The domestic ownership of Irish government bonds
rose from 28% at end 2012 to 48% in June 2014 and the biggest factor was the
Central Bank's 2013 deal on the promissory note debt of ex-Anglo Irish Bank
(renamed IBRC) -- see NTMA profile
here - - the 2013 IBRC Promissory Note repayment (non-cash settlement)
resulted in €25bn of long-dated Government bonds being issued to the Central
Bank of Ireland on liquidation of IBRC.
The Central Bank said today that outstanding
government bonds stood at €113.21bn in June 2014, with 11% due to mature in less
than three years. At end-June 2014, resident holders held 47.7% of
long-term Irish government bonds. resident credit institutions and the Central
Bank of Ireland, account for 91% of resident holdings.
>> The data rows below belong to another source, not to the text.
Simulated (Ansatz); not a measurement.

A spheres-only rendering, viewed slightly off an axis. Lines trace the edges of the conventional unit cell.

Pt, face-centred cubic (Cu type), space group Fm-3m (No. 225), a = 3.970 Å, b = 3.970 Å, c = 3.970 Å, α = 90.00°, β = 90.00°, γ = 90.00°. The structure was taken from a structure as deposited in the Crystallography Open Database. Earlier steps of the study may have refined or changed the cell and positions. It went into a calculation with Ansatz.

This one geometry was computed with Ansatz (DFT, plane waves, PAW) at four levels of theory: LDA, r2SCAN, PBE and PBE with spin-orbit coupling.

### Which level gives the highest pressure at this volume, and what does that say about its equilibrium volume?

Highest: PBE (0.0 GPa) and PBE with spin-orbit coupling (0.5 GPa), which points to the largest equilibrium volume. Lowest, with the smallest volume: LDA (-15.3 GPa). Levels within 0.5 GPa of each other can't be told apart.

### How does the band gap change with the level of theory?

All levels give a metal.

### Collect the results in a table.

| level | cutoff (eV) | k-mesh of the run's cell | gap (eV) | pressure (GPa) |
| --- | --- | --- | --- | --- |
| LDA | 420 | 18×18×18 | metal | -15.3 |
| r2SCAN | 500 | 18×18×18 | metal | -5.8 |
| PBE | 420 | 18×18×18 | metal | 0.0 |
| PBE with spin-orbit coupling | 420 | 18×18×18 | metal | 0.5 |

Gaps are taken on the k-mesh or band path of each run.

At the end of 1999, over 70%
of Irish bonds were held by domestic investors with the balance in the hands
of overseas investors. At end 2011 78% of Ireland’s MLT securities were held
overseas according to the NTMA - the debt agency.
The resident non-bank financial sector reported
holdings of €2.76bn in June 2014. The holders within this sector were
predominately other financial intermediaries at €1.13bn (Chart 1).
32% of outstanding Government bonds will mature
within the next 5 years. 27% of resident holders fall under this maturity
category, while the equivalent ratio for non-resident holders is higher at
37%. Furthermore, 30% (or €17.7bn) of long-term bonds held by non-resident
investors will mature from 2023 onwards (Chart 2).